If you're reading this post, chances are that you are wondering about options. For example, you may be asking yourself: "What is an option? What is an option pool? How do you grant options? How do they vest? What does it mean to exercise an option?" All good questions. Let's answer the first in this post and come back to the others later on.
An Option is a Security
In its most basic sense, an option is a security, like a share (but not identical). Options are securities which convert into, or can be exchanged for, other securities like shares. Another way to think of it is that an option grants the holder the right to acquire a share, subject to certain terms and conditions.
When dealing with options, this process of conversion or exchange is actually referred to as an "exercise". There are some arcane reasons for the different names which we can skip. What you need to know is that options are securities, but they are not shares.
Securities Laws Apply
Why is that distinction relevant? Well, for one thing, knowing that an option is a security should make you ask another question: "Are options subject to securities legislation?" Yes, yes they are. Even options issued by private companies are subject to securities laws. So before you start issuing options to anyone, go call your lawyer (and put down that template you found online - chances are it won't help you or save you any money).

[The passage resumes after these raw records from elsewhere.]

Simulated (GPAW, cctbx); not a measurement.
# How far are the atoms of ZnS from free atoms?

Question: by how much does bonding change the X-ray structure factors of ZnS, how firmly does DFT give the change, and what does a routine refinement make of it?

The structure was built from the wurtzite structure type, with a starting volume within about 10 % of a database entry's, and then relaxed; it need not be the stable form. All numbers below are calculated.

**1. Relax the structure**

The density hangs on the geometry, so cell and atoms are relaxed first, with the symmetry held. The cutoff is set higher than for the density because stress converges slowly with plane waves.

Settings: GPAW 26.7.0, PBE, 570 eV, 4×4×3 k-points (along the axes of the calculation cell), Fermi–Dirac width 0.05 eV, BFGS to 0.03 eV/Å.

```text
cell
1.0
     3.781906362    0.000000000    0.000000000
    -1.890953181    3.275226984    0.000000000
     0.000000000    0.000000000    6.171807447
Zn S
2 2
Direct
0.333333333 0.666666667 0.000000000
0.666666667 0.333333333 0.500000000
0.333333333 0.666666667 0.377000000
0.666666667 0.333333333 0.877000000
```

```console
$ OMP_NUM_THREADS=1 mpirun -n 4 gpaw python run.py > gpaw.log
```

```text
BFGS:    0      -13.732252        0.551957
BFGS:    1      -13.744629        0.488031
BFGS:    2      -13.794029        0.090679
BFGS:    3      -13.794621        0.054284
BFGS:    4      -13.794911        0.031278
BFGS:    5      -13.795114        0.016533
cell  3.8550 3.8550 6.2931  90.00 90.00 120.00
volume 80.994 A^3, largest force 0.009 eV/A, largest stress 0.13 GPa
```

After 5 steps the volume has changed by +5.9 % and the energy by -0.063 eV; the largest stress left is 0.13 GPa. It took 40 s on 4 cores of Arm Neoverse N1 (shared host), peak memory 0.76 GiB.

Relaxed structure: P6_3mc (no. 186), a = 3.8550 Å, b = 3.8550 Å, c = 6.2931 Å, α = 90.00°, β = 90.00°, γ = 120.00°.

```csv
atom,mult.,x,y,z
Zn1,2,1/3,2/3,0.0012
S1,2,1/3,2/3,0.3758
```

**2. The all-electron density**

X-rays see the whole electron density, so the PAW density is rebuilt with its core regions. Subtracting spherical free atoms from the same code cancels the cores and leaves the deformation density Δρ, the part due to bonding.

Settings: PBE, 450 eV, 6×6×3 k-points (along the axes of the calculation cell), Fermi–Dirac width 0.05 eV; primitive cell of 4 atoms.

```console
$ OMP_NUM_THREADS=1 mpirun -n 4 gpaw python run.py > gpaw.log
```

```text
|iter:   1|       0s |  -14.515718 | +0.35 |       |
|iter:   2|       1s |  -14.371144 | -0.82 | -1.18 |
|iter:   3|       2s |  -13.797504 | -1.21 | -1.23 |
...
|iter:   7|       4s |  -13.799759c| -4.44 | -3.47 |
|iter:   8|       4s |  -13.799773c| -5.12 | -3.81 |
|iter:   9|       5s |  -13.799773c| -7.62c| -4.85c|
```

Option Plans and Grant Documents
And knowing that they are not shares should tell you that options are not governed by a specific law (like the CBCA, for example). Options are instead governed by the option plan which created them and the option grant agreement or certificate which links them to an individual option holder.
An option plan is a document approved by a company's board of directors which will typically set out the following basic parameters:
- Who is eligible to hold options?
- How many options can be issued under the plan?
- Who decides who gets options and on what terms?
- How are options exercised?
- What happens is the company is sold?
- What happens if the option holder is no longer involved with the company?
There's more to it, naturally, but these are the generally speaking the most common issues which are addressed in option plans.
The grant agreement or certificate will usually state the following:
- The name of the grantee
- The number of options granted
- Vesting terms and conditions
- Exercise price
- Date of grant and expiry
Grant documents also usually include a statement saying that the options granted are subject to the terms of the option plan.
Let the Experts Help
One of the great things about dealing with startups and emerging tech companies is that they are full of brilliant people. But sometimes, their bootstrapping habits are hard to kick and they try and do things on their own just to save a few bucks.
You wouldn't issue shares on your own, would you? No.
So stick to the same rule with options, and let the experts help. Talk to your lawyer and your tax advisor before you do anything with options - there can be serious tax and other corporate consequences for both the company and the option holder if the plan and grants are not done correctly.
The content of this article is intended to provide a general guide to the subject matter. Specialist advice should be sought about your specific circumstances.